Posted on 09-10-2017 11:44 | By Papamoaner

And I’m not criticising Prof Mike Duke. He’s only doing his job and following his passion, and fair enough too. But the world is on a path to social decline, some of it caused by population explosion, affluence and technology. I believe it’s called evolution. Those romantic old days where travel was by horse. and cooking was by open fire, somehow seem more attractive on reflection.
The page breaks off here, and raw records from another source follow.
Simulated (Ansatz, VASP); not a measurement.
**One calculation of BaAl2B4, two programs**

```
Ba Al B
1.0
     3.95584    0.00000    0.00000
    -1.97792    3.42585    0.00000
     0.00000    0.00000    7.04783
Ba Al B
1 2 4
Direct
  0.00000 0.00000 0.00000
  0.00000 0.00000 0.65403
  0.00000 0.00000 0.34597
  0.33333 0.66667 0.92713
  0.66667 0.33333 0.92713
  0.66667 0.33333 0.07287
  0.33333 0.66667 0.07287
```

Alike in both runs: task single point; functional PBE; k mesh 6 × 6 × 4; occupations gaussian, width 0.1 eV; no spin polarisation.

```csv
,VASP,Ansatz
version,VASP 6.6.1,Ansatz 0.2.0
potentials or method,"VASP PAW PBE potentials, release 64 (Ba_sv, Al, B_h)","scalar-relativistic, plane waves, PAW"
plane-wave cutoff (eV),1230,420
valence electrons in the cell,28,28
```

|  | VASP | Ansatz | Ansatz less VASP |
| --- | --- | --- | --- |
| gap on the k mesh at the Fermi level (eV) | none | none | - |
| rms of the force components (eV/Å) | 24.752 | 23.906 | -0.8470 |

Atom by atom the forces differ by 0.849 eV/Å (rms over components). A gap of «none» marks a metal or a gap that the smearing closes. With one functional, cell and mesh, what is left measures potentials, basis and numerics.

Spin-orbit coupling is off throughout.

Posted on 09-10-2017 09:31 | By Papamoaner

Yes, and it’s already becoming noticeable that younger people will soon be unable to function let alone survive without some form of portable smartphone technology. Extrapolating that, I am predicting "under-skin surgical implants in the very near future, probably with a solar tattoo over it that signals "look everybody, I’ve got the latest" doubling as a solar charger to energise the chip, which need be no larger than a postage stamp. This is the same kind of madness that was predicted by brilliant physicists like Dr Fred Hoyle back in the 1950’s. He became an amateur novelist just for fun, and wrote "A For Andromeda" which became a popular TV drama about computers taking over the world and rendering humans redundant. Sound familiar? That man, an eminent scientist, had remarkable vision 65 years ago.

Yes, congratulations...

Posted on 09-10-2017 02:46 | By GreertonBoy

on putting more of us out of work... I wonder who will be able to buy anything once none of us have jobs or incomes?

Last human shut the door on the way out please

Posted on 08-10-2017 11:25 | By Papamoaner

My cellphone is already starting to get too big for its boots. In a few million years after humans have been made redundant our entire planet could be a huge desert devoid of foliage and life. Caused by a natural evolution of population explosion and technology explosion.